Surely there would have been less rhetoric over manufacturing’s importance from the government at the start of your career than there is now?


You don’t necessarily have to put it on a pedestal above everything else. Manufacturing used to be a bigger part of what Britain did. But in the wake of the financial crisis, people realised it could do more for the economy. There’s more of a reason to be interested, but it wouldn’t be there without the economic collapse. There was a fixation on the services sector driving growth, and politicians – quite rightly – began to think: “have we gone a bit too far?” But it’s not up to me to start banging a drum, saying we should resurrect the economy around the manufacturing sector. We would, however, be better off if we had double the number of very large companies operating in Britain that we could identify as proper manufacturers.

Should one of the government’s aspirations be for manufacturing’s share of GDP to grow?

It’s about 10% now. You might say that if it were 12% in a few years’ time, that would be good. But there are misunderstandings around this. For example, the cost of electronics in some manufactured goods now is many thousandths less than the equivalent cost in the middle of the last century. Relative to the rest of the economy, manufacturing experiences deflation in terms of prices. The fact that prices have gone down means the amount of money you get from a certain level of manufacturing output is always going to go down. Therefore for manufacturing to constitute a greater share of GDP, its rate of growth in terms of current prices would have to be enormous. Aspirations toward 15% are practically impossible – so I don’t think there’s much point in setting a figure.

What strategies should British engineering firms adopt in the future?

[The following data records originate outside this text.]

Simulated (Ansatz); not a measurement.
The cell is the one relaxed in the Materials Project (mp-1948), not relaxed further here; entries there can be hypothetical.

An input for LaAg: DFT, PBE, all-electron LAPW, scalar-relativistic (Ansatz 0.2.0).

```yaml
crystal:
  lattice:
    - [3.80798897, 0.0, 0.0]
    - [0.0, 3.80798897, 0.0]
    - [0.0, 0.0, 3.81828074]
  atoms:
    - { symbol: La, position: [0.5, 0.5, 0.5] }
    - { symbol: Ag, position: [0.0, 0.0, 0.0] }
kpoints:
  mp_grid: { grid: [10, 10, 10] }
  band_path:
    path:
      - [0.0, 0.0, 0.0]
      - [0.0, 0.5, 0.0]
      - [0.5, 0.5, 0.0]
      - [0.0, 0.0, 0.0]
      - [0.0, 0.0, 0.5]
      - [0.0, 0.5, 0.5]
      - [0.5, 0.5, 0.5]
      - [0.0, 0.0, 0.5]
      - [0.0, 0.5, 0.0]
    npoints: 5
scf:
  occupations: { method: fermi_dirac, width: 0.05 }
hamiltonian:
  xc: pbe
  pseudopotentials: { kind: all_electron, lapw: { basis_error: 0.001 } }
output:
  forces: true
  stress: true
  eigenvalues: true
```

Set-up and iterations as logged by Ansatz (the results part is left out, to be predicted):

Play to your strengths. Lord Kumar Bhattacharyya said to me some time ago, but I think it holds true today, that there were three things manufacturers needed to do: employ talented people; learn to transfer technology – not necessarily even develop wonderful technology, but understand it or get it from other people; and think in global terms. That’s not just about exploiting markets elsewhere, but more about seeing what is going on in the world. There may be opportunities.